Palm ends at two-week low on weaker rival oils, posts third weekly drop
Malaysian palm oil futures ended at a two-week low on Friday, posting their third straight weekly drop, hit by weaker rival edible oils and poor import margins in key markets hurting demand.
The benchmark palm oil contract for December delivery on the Bursa Malaysia Derivatives Exchange closed down 74 ringgit, or 1.7%, at 4,255 ringgit ($1,020.38) a tonne, its lowest closing since Sept. 2. Palm fell 0.54% for the week.
The decline was due to a bearish momentum in global vegetable oils and top consumer India’s hike in fortnightly import tariffs, making palm less competitive against sunflower and canola oils, said Anilkumar Bagani, research head of Mumbai-based vegetable oils broker Sunvin Group.
“Given the heavy selloff in Bursa Malaysia today and overall downward correction in global vegetable oil complex, we expect importers to stay away from palm oil buying for the time-being.”
Soyoil prices were down 0.6% on the Chicago Board of Trade BOcv1. Dalian’s most-active soyoil contract DBYcv1 fell 2.5%, while its palm oil contract DCPcv1 eased 3.9%.
The Chinese market was quiet amid negative import margins and ahead of long holidays, Bagani said. The Dalian will be closed from Saturday and will resume trade on Wednesday.
Palm oil is affected by price movements in related oils as they compete for a share in the global vegetable oils market.

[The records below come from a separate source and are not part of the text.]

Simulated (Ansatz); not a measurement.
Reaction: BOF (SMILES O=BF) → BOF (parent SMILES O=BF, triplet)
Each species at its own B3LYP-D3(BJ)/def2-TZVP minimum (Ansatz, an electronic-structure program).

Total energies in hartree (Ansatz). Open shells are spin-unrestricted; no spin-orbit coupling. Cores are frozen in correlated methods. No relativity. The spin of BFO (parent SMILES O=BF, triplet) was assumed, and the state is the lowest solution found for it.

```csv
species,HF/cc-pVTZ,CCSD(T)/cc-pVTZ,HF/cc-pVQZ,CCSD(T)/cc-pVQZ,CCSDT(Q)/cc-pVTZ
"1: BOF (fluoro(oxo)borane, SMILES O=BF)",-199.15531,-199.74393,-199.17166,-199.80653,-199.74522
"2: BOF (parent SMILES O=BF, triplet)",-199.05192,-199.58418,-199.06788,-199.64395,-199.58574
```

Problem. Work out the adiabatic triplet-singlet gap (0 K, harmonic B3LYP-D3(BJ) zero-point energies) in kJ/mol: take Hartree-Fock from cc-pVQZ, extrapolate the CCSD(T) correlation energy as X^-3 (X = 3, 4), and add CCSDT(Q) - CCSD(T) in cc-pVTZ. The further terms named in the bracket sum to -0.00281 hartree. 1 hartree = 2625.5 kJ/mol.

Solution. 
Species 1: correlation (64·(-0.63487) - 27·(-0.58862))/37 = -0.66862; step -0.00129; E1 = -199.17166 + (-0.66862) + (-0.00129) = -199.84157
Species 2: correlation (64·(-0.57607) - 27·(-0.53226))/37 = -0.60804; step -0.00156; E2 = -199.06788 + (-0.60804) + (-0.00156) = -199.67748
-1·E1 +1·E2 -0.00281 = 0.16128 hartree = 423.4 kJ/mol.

The Malaysian Human Resources Ministry said in a statement on Thursday that it has approved the entry of 32,000 foreign workers for the entire plantation industry, raising hopes that it would help alleviate a labour shortage that has hurt palm oil production.
“In Indonesia, traders are estimating slower palm oil production growth in remaining 2021 period, but we believe the lower production pace has been priced in and the lower biodiesel production numbers are bearish for the market,” Bagani said.